Saturday, May 17, 2014

Three Beautiful Things 05-16-14: Photo Amble, Trust and Learning, Remembering Poets


1.  The shoes I wear seem to be giving my heels and toes proper support (if that was the problem before....).  This means I can walk a lot more and today I walked all around our neighborhood, went into the Whiteaker neighborhood, and eventually made my way downtown and then to the Bier Stein.  I didn't take a ton of pictures -- maybe not even a pound -- but I took some and here are three of them:


What's Your Angle?;

We Deliver


Imagine

Holding Hands





2.  The Deke and I met at the Bier Stein and talked some house business and then relaxed into some conversation the mysteries of students learning stuff and just what brings it about.  I'm not sure, but I think the most significant source of learning is trust.
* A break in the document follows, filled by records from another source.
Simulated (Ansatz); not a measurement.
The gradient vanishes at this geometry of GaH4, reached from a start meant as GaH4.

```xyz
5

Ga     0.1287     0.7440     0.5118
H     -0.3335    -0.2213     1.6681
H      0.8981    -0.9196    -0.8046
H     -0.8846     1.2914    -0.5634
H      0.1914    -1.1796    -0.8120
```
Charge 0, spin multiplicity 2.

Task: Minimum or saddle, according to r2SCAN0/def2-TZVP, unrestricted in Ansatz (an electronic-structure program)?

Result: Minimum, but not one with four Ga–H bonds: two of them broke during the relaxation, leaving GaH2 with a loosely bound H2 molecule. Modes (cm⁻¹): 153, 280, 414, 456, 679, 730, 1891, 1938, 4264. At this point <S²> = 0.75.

3.  Our conversation carried over to Sixteen Tons.  Scott Shirk had texted me that the George Plimpton documentary was  on tonight and that made me think about The Paris Review which made me think about that journal's interviews with writers which made me think of reading Donald Hall's book Remembering Poets back in 1978 and the Deke and I talked about Hall's contempt for audiences who seemed enchanted with Dylan Thomas' drunkenness -- Hall accused them of cheering him to his death (by alcohol).  It was fun thinking back on that book and the impact it's had on me, especially in sorting out the writers' work from their often carefully manufactured public personae.  The book examines Frost's grandfatherly public persona in contrast to his dark poems and his more difficult private person and Hall's discussion opened up for me the existential depth of Frost's work in ways that are very much still with me, as in the closing lines of his "Desert Places".  

They cannot scare me with their empty spaces
Between stars--on stars where no human race is.
I have it in me so much nearer home
To scare myself with my own desert places.